- by theguardian
- 07 Oct 2022
Facebook announced on Thursday it will begin testing end-to-end encryption as the default option for some users of its Messenger app on Android and iOS.
The development comes as the company is facing backlash for handing over messages to a Nebraska police department that aided the department in filing charges against a teen and her mother for allegedly conducting an illegal abortion.
Facebook messenger users currently have to opt in to make their messages end-to-end encrypted (E2E), a mechanism that theoretically allows only the sender and recipient of a message to access its content.
But had all Facebook messages been encrypted by default back in June when Nebraska police issued a search warrant for Facebook user data of the mother investigated in the case, Facebook would not have messages to hand over to police in the first place.

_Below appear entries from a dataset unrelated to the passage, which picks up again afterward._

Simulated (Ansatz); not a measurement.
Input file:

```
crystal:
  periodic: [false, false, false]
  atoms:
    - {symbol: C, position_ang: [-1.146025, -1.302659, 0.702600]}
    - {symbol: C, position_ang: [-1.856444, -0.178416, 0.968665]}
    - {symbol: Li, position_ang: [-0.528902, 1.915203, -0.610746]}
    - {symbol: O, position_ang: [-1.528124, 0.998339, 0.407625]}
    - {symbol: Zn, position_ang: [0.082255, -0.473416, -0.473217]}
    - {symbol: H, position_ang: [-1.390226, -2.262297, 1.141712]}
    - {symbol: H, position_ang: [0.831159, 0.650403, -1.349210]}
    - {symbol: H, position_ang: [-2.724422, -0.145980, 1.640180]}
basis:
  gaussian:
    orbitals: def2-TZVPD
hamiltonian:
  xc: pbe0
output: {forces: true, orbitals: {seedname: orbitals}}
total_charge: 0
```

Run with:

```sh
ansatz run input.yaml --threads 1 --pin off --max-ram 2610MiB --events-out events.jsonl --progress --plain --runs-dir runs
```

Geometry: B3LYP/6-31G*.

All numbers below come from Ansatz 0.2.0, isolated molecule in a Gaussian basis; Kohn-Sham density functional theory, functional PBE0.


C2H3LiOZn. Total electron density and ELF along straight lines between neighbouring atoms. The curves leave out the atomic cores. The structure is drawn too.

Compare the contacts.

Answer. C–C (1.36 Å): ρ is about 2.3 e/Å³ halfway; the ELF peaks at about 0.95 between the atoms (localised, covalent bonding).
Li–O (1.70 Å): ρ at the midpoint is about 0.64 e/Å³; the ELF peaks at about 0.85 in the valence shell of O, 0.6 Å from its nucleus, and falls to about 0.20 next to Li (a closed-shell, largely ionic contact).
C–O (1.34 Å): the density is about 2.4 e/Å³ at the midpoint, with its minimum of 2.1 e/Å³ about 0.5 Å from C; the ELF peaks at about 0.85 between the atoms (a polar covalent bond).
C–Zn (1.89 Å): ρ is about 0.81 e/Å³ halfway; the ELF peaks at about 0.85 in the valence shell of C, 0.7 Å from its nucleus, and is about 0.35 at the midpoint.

Facebook spokesperson Alex Dziedzan said on Thursday that E2E encryption is a complex feature to implement and that the test is limited to a couple of hundred users for now so that the company can ensure the system is working properly.
The extent of the user data Facebook ended up handing over is not clear, but private messages between the women discussing how to obtain abortion pills were given to police by Facebook, according to the Lincoln Journal Star.
Experts previously told the Guardian that the main way for tech companies to avoid aiding in abortion-related prosecutions is to not store or collect the data at all.